It's amazing what you find out that you don't have when someone else brings it up. One of my missing commons is the 1990 Topps card of Ivan Calderon. I can never find it at a justifiable price on eBay (it's only worth 5 cents at hi value) and I'm not going to buy a team set when I'm only missing two cards.
With all the packs of cards I opened up in 1990, I never got this card. I'm astounded. I racked up more commons in 1990 packs than stars. I guess it has to do with the law of averages, but I'm beginning to wonder. If I'm desperate to open a lot of packs that aren't from the past two years, I sometimes pick up those repack boxes. It's part nostalgia, part wonderment, part catching up and part desperation. A nice mix indeed.
Funny thing is, when I open the packs from 1990 today, they mostly contain every star I was deprived of back then. Maybe it's the universe correcting things. Maybe it's OK to pull those "star" cards and hot rookie cards now, because they are essentially worthless as a collectible. I pull Ripkens and Griffeys and Alomars and Pucketts left and right out of these packs today. All I pulled back then were Donn Pall and Kelly Mann. It was rare to pull a Nolan Ryan or a Jose Canseco.
Kevin, the newest blogger at A Pack A Day, and of the great sites, The Great 1965 Topps Project and Orioles Card "O" The Day, reminded me of this fact after he sent a massive list of White Sox cards to choose from. In fact he had both cards that I was missing from the 1990 Topps White Sox team set and a bunch of others that I didn't really realize that I didn't have.
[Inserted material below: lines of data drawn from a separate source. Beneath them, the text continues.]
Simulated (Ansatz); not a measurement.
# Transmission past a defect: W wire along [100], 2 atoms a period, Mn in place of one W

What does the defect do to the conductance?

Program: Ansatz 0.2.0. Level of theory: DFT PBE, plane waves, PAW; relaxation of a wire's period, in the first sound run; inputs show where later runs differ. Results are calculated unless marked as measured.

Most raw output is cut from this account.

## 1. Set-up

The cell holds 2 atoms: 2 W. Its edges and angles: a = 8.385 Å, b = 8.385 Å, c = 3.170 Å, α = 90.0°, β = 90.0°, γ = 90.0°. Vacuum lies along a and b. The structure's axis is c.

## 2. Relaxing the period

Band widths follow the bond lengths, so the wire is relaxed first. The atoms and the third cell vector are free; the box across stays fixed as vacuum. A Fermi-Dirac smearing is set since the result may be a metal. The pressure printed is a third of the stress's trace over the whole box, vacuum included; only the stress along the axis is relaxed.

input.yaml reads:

As I was paring down his list to cards I actually needed, a strange pattern started to emerge. Team sets that I thought I had completed were coming up short. There was no tampering done to my collection or mislabeling. There were cards that I knew that I didn't have, but for some reason glossed over and forgot about. I guess I was focused on more current sets and sets that were older than I was to really notice that some of the sets from my heyday of collecting weren't complete.
I chalk it up to being bored with the cards I collected as a kid. The way I figure it, I missed out on so much collecting when I was away from the hobby, I've been trying to cram in everything that I've missed instead of making sure my original cards were completed. I was sure that my 1993 collection wasn't up to snuff. That was the year my collecting started to wane and by April 1994 I bought a handful of packs and decided I couldn't keep up with all the new releases and the new higher prices of packs. This was coupled with cards disappearing from grocery stores and my local drugstore putting all the packs behind glass. Plus, all the card shops that popped up since 1990 were all gone.
Thank you Kevin, for making me realize my original goal of getting back into collecting White Sox cards. I feel refreshed by the revelation. I'll still keep focus on much older sets and the current releases, but I'll keep a special eye out for cards that came out during my second wave of collecting (1990-1994), with special focus on 1990 to 1992. Those are the years that I have glaring holes that I once thought were filled.
2 comments:
No problem! Having just gotten back into collecting myself after not being a diehard collector since the mid-90's, my approach has been scattershot as well. I'm trying to focus more on trading this year, so I can finally get some pesky 80-99% complete sets finished.
Amen! Not until I started putting my entire collection into a computer-based program (CardCollector) did I even realize how many of my own sets were "just shy" of completion, or how many sets were out there that I had never even heard of! The internet swap met has been doing wonders for my collection and hopefully, I am providing the same service to others!